So where exactly was the sky world of the shaman during the age of Göbekli Tepe? In an attempt to answer this question, we must examine the deepest, most profound, cave art of Ice Age Europe.

6

WINDOW ON ANOTHER WORLD

I
f the hermetic axiom of “as above, so below” were to be applied to the construction of Göbekli Tepe in the tenth millennium BC, then it would suggest that ritual activity taking place within its enclosures was reflected in some manner in the heavens, and vice versa. Going beyond the imagined portal created by the twin pillars standing at the center of the structures is likely to have projected the shaman or initiate into some part of the night sky, but where exactly?

Some idea might be gleaned from the Ice Age cave artists of the late Paleolithic age. Although much of the beautiful imagery seen in the caves suggests a clear interface between the physical world and the perceived supernatural realms existing beyond human consciousness, certain painted panels are now thought to convey abstract celestial themes as well.
1
Three examples can be cited in this respect, and in each case the panels or friezes are positioned in the direction of the area of sky where the relevant stars were to be seen during the epoch in question.

THE LASCAUX SHAFT SCENE

The first example is the famous Shaft Scene from Lascaux Caves near Montignac in France’s Dordogne region. Located in a pit 16 feet (4.9 meters) deep, which could only be accessed using a rope (the remains of which have been found), the scene is composed of a set of images that have mystified paleontologists since the chance discovery of the cave complex by four teenagers in 1940.

From right to left, the painted fresco—which is approximately ten feet (three meters) across—shows a wounded bison, a birdman, a bird on a pole, and a rhinoceros (see figure 6.1 on p. 70, although the rhino is not shown here). Black loops drawn beneath the bison’s belly indicate the release of its entrails, perhaps by the barbed spear seen cutting across its body at an acute angle. Either that or it has been gored by the rhinoceros, which appears to be walking away from the scene. Facing the bison is a male human figure, who either has the head of a bird or wears a bird mask. He leans backward in a most awkward position and has an erect penis, a stance that could indicate he is a bird shaman experiencing an ecstatic trance state (the ingestion of psychotropic substances often causes male erection).
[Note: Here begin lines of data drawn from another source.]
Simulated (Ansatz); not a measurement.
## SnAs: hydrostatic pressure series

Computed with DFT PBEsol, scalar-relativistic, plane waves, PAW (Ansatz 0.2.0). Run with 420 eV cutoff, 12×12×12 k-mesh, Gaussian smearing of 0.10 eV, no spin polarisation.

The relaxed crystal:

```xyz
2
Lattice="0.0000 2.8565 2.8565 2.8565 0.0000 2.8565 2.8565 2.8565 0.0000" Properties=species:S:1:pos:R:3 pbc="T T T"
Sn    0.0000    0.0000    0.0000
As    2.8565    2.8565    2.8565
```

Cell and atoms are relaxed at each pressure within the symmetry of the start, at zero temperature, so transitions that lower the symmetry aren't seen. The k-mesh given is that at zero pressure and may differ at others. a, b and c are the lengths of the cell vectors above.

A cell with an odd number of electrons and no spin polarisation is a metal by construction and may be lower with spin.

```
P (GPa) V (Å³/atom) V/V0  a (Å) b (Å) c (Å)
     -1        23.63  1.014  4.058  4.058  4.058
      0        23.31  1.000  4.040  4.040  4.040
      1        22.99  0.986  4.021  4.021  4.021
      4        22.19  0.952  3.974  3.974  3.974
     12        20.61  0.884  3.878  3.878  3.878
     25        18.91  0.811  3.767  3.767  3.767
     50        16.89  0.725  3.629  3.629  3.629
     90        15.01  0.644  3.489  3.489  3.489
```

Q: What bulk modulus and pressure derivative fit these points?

Confirming the significance of the figure’s avian features is the presence just below his feet of a bird on a pole, its head and beak resembling those of the birdman. Off to the left is the rhinoceros, whose role is debatable; he could have gored the bison, or he might simply be associated with the birdman’s blatant display of virility (rhino horn, being phallic in appearance, is valued in some cultures as an aphrodisiac). Next to the creature’s upraised tail are six black dots drawn in pairs, the meaning of which is unclear.

The panel’s awkward positioning at the bottom of a deep shaft, along with the fact that it shows the only human figure in the entire cave complex, indicates that it held some special significance to the Upper Paleolithic peoples who entered Lascaux and decorated its corridors and halls with a whole menagerie of Ice Age animals.

THE SUMMER TRIANGLE

Many scholars have attempted to understand Lascaux’s Shaft Scene, although no consensus regarding its meaning has ever been reached. However, in 2000 German scholar Dr. Michael Rappenglück of the University of Munich came up with a truly inspired interpretation of the painted panel. He argues that the entire scene is an abstract map of an area of sky featuring a group of three bright stars known collectively as the Summer Triangle, these being Altair in Aquila, Vega in Lyra, and Deneb, the brightest star in the constellation of Cygnus, the celestial bird or swan, known also as the Northern Cross.
2
At the time the Shaft Scene was created, ca. 16,500–15,000 BC, Deneb acted as the Pole Star, as it was the closest star to the celestial pole, the turning point of the heavens.